Courtney Barnett faced a challenge after her explosion into the mainstream a few years ago. Her winning formula of scattergun ramblings and comical anecdotes, laid like an unmade duvet over a bed of fast-paced alternative rock, seemed unlikely to sustain its captivating energy over another album.
On Tell Me How You Really Feel, her sophomore solo album, Barnett has found a way to retain the intelligence of her songwriting, while finding ways to innovate and explore new areas of her psyche. There's a noticeable lack of a clean-cut hit in the vein of Elevator Operator or Depreston from her debut Sometimes I Sit and Think, but there's many a meaty song to fall in love with, and I suspect many a listener will see themselves in Barnett's excavations of her most inner anxieties.
Anxiety is a theme that permeates much of the record in both subtle and obvious ways – most prominently, of course, with the playful Crippling Self Doubt and a General Lack of Self-Confidence, on which Barnett recognises her tendency to put others on a pedestal: "I never feel as stupid as when I'm around you". Overall, it's a much blacker record than her debut, starting right off with Hopefulessness, which rolls out of its own murky depths and morphs into a full-noise rock snarl.

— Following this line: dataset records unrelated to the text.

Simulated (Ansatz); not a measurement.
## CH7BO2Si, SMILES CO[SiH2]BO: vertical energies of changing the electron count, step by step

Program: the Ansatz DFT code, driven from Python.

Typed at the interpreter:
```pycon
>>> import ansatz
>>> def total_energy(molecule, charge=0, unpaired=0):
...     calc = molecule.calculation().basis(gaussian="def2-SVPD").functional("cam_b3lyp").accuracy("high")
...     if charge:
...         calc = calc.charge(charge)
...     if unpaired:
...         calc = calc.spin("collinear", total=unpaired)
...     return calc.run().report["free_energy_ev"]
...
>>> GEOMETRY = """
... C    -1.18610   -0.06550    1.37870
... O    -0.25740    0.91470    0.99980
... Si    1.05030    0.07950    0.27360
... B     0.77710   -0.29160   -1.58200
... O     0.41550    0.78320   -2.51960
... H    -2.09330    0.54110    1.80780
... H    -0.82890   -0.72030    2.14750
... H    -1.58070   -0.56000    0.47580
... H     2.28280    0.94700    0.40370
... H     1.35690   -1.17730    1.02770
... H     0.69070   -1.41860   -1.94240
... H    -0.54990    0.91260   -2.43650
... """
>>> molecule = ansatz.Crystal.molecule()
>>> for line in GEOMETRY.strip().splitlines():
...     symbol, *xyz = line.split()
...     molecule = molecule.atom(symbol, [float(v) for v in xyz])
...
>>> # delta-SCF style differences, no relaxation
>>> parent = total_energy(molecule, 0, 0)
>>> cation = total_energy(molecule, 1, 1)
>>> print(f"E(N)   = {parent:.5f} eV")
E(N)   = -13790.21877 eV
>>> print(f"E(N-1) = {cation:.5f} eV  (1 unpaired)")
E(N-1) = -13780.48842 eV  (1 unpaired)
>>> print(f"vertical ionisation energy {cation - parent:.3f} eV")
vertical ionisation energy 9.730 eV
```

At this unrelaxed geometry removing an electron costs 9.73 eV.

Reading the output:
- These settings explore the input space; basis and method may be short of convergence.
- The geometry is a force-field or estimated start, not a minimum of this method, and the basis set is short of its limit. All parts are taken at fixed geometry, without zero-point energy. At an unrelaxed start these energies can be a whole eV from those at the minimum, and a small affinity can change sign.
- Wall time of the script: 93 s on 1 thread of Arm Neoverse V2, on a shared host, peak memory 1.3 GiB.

Barnett has always done darkness beautifully, but she retains some measured optimism on the record, such as on City Looks Pretty, which could reference her writer's block: "Wakin' up to another dismal day/You got a ways to go, you oughta be grateful". Nameless, Faceless, her most political song yet, puts an internet troll in his place: "He said, "I could eat a bowl of alphabet soup/And spit out better words than you/But you didn't."